New Zealand’s PISA shock

Rose Patterson
Insights Newsletter
6 December, 2013

This week’s 2012 PISA results should have sent shockwaves down the country.

New Zealand slipped from 7th to 13th place in reading, 13th to 23rd in maths, and from 7th to 18th in science in the OECD’s Programme of International Student Assessment (PISA), a study of half a million 15-year olds in 65 countries.
 
But it seems that some of the shock was absorbed last week when Education Minister Hekia Parata announced that a drop would be probable, and that the drop in rankings would be due to the improved performance of Asian countries.

Indeed, the top seven performers are Asian jurisdictions like Singapore and Hong Kong. Shanghai’s 15-year-olds are a full three years ahead in performance compared with the average OECD 15-year-old.

But attributing New Zealand’s slip in rankings to the rise of the Asian dragons masks three undeniably shocking facts. First, it was not just the ranking that slipped: it was actual performance.

New Zealand’s 15-year-olds of 2012 were around 6 months behind their counterparts of 2009 in maths.
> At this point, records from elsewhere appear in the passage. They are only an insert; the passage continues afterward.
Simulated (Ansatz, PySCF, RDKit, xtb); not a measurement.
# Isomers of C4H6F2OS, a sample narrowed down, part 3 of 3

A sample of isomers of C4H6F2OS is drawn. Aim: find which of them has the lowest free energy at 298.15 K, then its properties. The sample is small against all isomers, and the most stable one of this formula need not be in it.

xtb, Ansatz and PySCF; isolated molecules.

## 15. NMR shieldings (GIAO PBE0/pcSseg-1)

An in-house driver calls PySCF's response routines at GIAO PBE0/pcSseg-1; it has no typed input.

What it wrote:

Second, the drop in performance was not due to a gradual downward trend such as we saw between 2000 and 2009. It was a sharp turn for the worse. 

Third, it is not just average results that are concerning. The kids at the bottom are falling further and further behind. One in four (23 per cent) 15-year-olds cannot do maths at a level needed for work or further education. That is an increase of seven percentage points from 2009.

So what can New Zealand do with this shock?

My journey this year to Singapore, Germany, Finland, England, and Canada revealed that shocking PISA results in educational performance can be a spur and a catalyst for widespread change. In 2000, the first year of PISA, Germany found that they performed much worse than they expected, with low average performance and wide disparities between the top- and bottom-performing students.

Teachers and their unions in Germany got behind reforms to drive up standards and improve the system, and they have seen remarkable gains in the last 12 years. Even in the last four years, Germany surged ahead, while New Zealand fell sharply behind. Where New Zealand was ahead of Germany in 2009, Germany now sits at 16th place while we have fallen to 22nd.  

Next week The New Zealand Initiative releases its second report in a series on teacher quality, reporting on how leading jurisdictions like Germany and Singapore have strengthened their teaching professions. 

But before we even begin to talk reform, New Zealand needs to acknowledge that these PISA results are shocking.